The Voice Referendum is very likely in the hands of the young 

On October 14 Australians will head to the polls to decide whether an Indigenous Voice to parliament will be enshrined in the constitution.

For those aged under 42 it will be the first time they have been called to vote in a referendum in Australia. Many did vote in the plebiscite six years ago in favour of same-sex marriage (where the youth vote drove the result). However, a plebiscite doesn’t change the constitution (though everyone knew the result would be acted upon).

Since 1901 there have been 44 referendums, with only eight proving successful. For this referendum to be successful, the proposed change must pass by a “double majority”, which means a majority of voters nationwide and a majority of voters in a majority of the states (at least four out of the six states). Meaning that in order to pass, a referendum has to be a non-contentious idea, like allowing the Senate and the House of Representatives elections to be held at the same time; a retirement age for judges; counting Aboriginal Australians in the census.

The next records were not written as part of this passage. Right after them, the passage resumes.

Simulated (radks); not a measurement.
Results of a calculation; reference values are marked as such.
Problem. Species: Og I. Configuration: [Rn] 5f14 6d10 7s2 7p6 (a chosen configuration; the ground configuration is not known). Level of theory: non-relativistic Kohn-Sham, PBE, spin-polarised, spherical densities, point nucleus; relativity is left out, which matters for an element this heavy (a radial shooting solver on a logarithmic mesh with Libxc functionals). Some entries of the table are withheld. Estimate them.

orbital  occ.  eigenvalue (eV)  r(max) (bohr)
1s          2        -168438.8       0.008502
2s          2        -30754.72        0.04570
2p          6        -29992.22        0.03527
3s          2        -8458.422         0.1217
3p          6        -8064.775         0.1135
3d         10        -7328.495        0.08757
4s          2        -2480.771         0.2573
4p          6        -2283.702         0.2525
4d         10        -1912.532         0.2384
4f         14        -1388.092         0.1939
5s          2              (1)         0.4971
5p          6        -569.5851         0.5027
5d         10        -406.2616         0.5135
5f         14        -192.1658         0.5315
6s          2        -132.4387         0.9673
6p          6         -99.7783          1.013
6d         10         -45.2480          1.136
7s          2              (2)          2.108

So, what does this all tell us? It means that in Australia change is hard and slow to happen. Historically when it comes to voting Australians have been guided by party loyalties, playing into a two-party system. But that is changing as millennials and generation Z (the youth vote) are driven more by issues like the environment and social justice than party fidelity.

In an article by Intifar Chowdhury in the Conversation, at the 2019 federal election 42% of those under 24 did not vote for either of the major parties. For those over 65 that number dropped to 12%.

This progressive and hopeful outlook combined with skyrocketing numbers of young people enrolling to vote, places the success of the yes vote firmly in the hands of young people.

A common pattern across the polls is that generations are not on the same page. Poll featured in article.

According to the Australian Electoral Commission the national youth enrolment rate is now at 91.4% (that’s about 1.8m voters aged between 18 and 24), up from 86.4% (1.66 million voters) a year ago. The number of Indigenous Australians enrolled has also risen from 84.5% to 94.1% in the same timeframe.

Research from the Australia Institute found younger Australians were most likely to support the Voice, with 73% of 18 to 29-year-olds surveyed saying they plan to vote Yes, 15% to vote No and 12% saying they didn’t know.

Speaking with Richard Denniss, executive director at the Australia Institute, said that it was young people that could turn the tide in the yes vote.

“Our research shows new Australians and young Australians are most optimistic about making Australia the best it can be, and most likely to support the Voice,” Dr Denniss said.

“Young Australians ought to talk to their parents and grandparents about why they so strongly support the Yes vote and their hopes for the future of our nation.”

The Australian Institute also ran a survey in South Australia specifically between the 1st and 7th of August 2023 that found that two in five South Australians (43%) indicating that they will vote Yes, compared to 39% with No, and 18% saying they are still unsure.

Noah Schultz-Byard, South Australian director at the Australia Institute says that South Australia will be key for the upcoming referendum.

“As the only jurisdiction with a legislated First Nations Voice to Parliament, and as a potential swing state, South Australia will likely be one of the key battlegrounds ahead of the upcoming referendum.”